We celebrate our fallen dead with barbecues and sales here in the United States. Sometimes there are parades and ceremonies, but often it’s just chicken, burgers, and the best prices of the year.It may be appropriate, though, that our observance marks what’s valuable to us as a nation. Gathering to eat with family and friends–that’s well and good; the endless pressure of consumerism–maybe not so much.
Is this what those who died for our country gave their lives for? Shouldn’t it have been for higher ideals? Freedom, democracy, the overthrowing of oppressors?
Maybe that is what they died for and we have simply forgotten. Maybe freedom includes the right to shop and barbecue. Or perhaps we balk at thinking about the bigger concepts, about what freedom and democracy really mean, about how each term has multiple, complex meanings. What looks like freedom to one person could be oppression to another. Were all our wars just? Were all our actions in them justified? Did our fallen die in vain?
No matter the answers, though, we should still honor today all those who died. Whatever the reasons, they sacrificed themselves, and such an offering should not go unnoticed. There are those we knew personally and whose loss is most keenly felt; there are also hosts of others, unknown by us and some unknown by any, whose loss we can never fully sense or measure. Sorting out the whys and wherefores can wait as we simply mourn.

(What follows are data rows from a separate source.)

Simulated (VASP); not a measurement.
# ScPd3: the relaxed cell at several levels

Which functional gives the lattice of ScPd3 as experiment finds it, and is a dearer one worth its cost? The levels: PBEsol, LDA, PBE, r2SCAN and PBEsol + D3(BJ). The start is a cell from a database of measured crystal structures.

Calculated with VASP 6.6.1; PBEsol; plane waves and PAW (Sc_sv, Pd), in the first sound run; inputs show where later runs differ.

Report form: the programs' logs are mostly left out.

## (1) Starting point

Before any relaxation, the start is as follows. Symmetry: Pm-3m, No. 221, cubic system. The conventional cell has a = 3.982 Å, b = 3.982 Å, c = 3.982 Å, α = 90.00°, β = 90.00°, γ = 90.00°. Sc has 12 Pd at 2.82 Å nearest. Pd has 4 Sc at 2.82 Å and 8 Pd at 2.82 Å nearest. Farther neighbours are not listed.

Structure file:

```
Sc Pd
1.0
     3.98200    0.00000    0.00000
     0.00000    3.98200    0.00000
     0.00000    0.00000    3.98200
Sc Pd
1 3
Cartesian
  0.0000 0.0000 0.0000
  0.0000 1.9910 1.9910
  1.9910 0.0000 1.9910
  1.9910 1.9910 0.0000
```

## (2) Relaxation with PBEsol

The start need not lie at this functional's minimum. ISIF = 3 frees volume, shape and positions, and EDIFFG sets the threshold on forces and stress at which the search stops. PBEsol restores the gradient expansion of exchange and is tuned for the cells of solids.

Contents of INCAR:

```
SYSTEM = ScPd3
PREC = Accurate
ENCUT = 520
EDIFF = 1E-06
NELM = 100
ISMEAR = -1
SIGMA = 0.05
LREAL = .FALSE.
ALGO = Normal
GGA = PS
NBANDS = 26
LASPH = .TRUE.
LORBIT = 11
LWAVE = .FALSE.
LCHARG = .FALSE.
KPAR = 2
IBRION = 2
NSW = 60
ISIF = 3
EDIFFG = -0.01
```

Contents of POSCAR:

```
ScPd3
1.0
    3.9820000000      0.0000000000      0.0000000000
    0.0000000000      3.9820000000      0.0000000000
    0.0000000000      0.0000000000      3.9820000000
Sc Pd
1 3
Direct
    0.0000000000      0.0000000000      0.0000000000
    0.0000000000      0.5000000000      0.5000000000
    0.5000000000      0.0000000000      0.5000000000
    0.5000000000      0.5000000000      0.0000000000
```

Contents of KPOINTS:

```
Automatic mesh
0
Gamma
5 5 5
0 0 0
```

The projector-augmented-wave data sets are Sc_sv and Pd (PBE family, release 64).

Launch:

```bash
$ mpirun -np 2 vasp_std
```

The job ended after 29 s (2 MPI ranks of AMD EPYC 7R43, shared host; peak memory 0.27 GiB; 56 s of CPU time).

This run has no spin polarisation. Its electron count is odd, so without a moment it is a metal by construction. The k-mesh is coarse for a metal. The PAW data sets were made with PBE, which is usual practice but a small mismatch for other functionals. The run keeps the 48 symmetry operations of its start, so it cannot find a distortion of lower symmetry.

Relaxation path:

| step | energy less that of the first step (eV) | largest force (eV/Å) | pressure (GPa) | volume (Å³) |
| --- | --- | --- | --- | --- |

Tomorrow, though, let us renew our dedication to promoting peace, so that no child again knows the loss of a parent in war, and no parent that of a child. This will require greater attention to the tricky concepts of freedom and oppression; to the small inequalities that can fester and lead to bigger conflicts; and to thoughtful, reasoned, informed diplomacy. Is that possible in this era? I have my doubts, but I also know that in order to truly honor our dead, we have to try.